Page 44, line 40, at end insert--
(". The conferral of functions in relation to Northern Ireland on any Minister of the Crown.").

The noble Lord said: This is a technical amendment to ensure that functions in the transferred field in relation to Northern Ireland cannot be conferred on a Minister of the Crown without his consent. This is necessary because the functions of a Minister of the Crown in relation to Northern Ireland are excepted from the exception of the Crown in paragraph 1 of Schedule 2, but it would not be appropriate for the Assembly to be able to confer new functions on a Minister of the Crown without prior consultation and consent. There might, for example, be propriety or financial considerations which would need to be taken into account before such agreement could be given. I beg to move.

On Question, amendment agreed to.

Lord Dubs moved Amendment No. 253A:

Page 44, leave out lines 41 and 42 and insert--
(" . Property belonging to Her Majesty in right of the Crown or belonging to a department of the Government of the United Kingdom or held in trust for Her Majesty for the purposes of such a department (other than property used for the purposes of the armed forces of the Crown or the Ministry of Defence Police).").

On Question, amendment agreed to.

[Amendments Nos. 254 and 255 not moved.]

Lord Dubs moved Amendment No. 256:

Page 45, leave out lines 5 and 6 and insert--
(". The Post Office, posts (including postage stamps, postal orders and postal packets) and the regulation of postal services.").

On Question, amendment agreed to.

Lord Dubs moved Amendment No. 257:

Page 45, line 11, leave out ("including the creation of offences and penalties") and insert--
("( ) the creation of offences and penalties;").

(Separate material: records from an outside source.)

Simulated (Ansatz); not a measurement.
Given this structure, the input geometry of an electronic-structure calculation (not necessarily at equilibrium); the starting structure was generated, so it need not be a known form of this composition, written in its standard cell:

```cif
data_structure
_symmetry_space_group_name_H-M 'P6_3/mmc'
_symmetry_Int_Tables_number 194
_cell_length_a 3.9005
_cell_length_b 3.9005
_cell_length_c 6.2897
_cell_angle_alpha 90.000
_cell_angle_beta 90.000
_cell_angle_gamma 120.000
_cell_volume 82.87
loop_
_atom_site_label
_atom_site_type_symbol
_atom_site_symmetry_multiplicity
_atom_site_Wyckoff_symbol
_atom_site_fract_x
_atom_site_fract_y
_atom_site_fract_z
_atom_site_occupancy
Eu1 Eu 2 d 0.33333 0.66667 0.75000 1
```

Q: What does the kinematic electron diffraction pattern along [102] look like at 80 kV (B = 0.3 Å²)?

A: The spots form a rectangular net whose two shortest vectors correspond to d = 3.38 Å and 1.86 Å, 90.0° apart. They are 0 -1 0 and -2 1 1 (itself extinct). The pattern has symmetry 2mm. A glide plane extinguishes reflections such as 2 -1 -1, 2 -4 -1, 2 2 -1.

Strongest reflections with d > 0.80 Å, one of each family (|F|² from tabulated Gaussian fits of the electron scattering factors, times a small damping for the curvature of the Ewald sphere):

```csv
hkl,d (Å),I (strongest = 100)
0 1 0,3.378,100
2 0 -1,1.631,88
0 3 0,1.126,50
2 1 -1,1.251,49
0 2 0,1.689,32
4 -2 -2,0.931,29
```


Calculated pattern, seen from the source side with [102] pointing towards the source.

The noble Lord said: In moving Amendment No. 257, I wish to speak also to Amendment No. 260. These amendments bear on paragraph 8 of Schedule 3. The first is a technical amendment to avoid confusion and to ensure that the criminal law is contrasted with the civil law. The second amendment has the effect of ensuring that the reservation of the criminal law and creation of offences and penalties does not include matters within paragraph 16 of Schedule 2 which excepts national security and provisions to do with terrorism, subversion and so on. Thus the amendment ensures that these matters are excepted rather than reserved. I beg to move.

On Question, amendment agreed to.

Lord Molyneaux of Killead moved Amendment No. 258:

Page 45, line 11, at end insert ("but not the law relating to abortion;").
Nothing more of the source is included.